Monterey Viewpoint

Traveling Adventures

Gas line

I had no clue there was a gas shortage in Tennessee, Georgia, and South Carolina as I ventured out on my trip from Michigan back to Florida…(Could this be due to Ike shutting down refineries?)

After a full hour’s stop-and-go traffic near Chattanooga, I entered Georgia at down to a quarter tank of gas (my car only has a 15 gallon tank.) I stopped for that old universal need to empty my bladder and fill my gas tank – and found that three stations at that stop were all out of gas! Yikes!

Next exit, one station, with long lines – by the time I got to the pump, my needle was touching the red empty. They were only allowing $30 worth per car – and CASH only. Working my way toward Atlanta – three more stops, and NO GAS. Down to about a quarter tank, I figured I better get a motel room and see what I could find out on the news. TV News – Yep, Georgia is out of gas! The shortage is expected to last anywhere from a week to a month.

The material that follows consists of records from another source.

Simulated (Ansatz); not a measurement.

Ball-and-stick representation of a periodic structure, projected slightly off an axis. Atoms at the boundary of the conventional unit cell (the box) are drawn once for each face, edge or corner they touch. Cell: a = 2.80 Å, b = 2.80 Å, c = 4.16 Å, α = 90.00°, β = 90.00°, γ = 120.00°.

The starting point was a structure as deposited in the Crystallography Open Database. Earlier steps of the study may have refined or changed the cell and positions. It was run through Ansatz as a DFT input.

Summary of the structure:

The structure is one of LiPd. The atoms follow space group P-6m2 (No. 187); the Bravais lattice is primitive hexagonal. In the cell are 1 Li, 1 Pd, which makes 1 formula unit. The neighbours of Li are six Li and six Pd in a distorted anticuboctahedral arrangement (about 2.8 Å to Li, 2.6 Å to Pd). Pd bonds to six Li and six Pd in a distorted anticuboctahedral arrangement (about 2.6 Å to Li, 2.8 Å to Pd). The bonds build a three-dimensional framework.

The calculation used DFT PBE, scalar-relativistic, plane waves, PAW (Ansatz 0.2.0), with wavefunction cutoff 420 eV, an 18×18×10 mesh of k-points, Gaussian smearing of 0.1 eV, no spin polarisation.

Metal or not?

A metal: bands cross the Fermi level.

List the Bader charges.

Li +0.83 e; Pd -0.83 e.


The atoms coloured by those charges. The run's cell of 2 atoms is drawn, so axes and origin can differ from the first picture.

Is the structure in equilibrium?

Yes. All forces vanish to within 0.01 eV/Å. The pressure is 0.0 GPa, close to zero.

In a state of panic now, I went to sleep early, so I could get a jump on the situation in the morning. As I left the motel at 5:30 a.m., a station across the street sprouted two huge lines of cars starved for gas. I had to travel a block in the wrong direction and made it into the line. Forty-five minutes later I had a full tank and was leaving the station as they began shutting down the lines. No more gas.

With no traffic, I got past Atlanta and figured I’d better start looking for gas at half a tank, not an-eighth as normal. First stop was a winner – one station out of three had gas, and I got my fill. Showee! Maybe I can make it! I did make it to Florida, where blessedly there is plenty of gas. Hoorah!

Question: How can the entire metropolitan area of Atlanta and north Georgia be without gas for such and extended period of time??!! This is ridiculous to say the least.

In the United States, nobody has built a new refinery in over 25 years, even though existing refineries are producing at near capacity. Investor’s Business Daily provides reasons that highlight persistent environmentalists’ resistance and battles in court as well as the need for hundreds of permits pertaining to required reduction of sulphur content in gasoline. Add to this the poor return on billions of dollars in investment, and it appears that the last refinery has been built. Maybe it’s time for America to wake up.

One thing I can tell you. You don’t ever want to be on the road with no fuel at the pumps.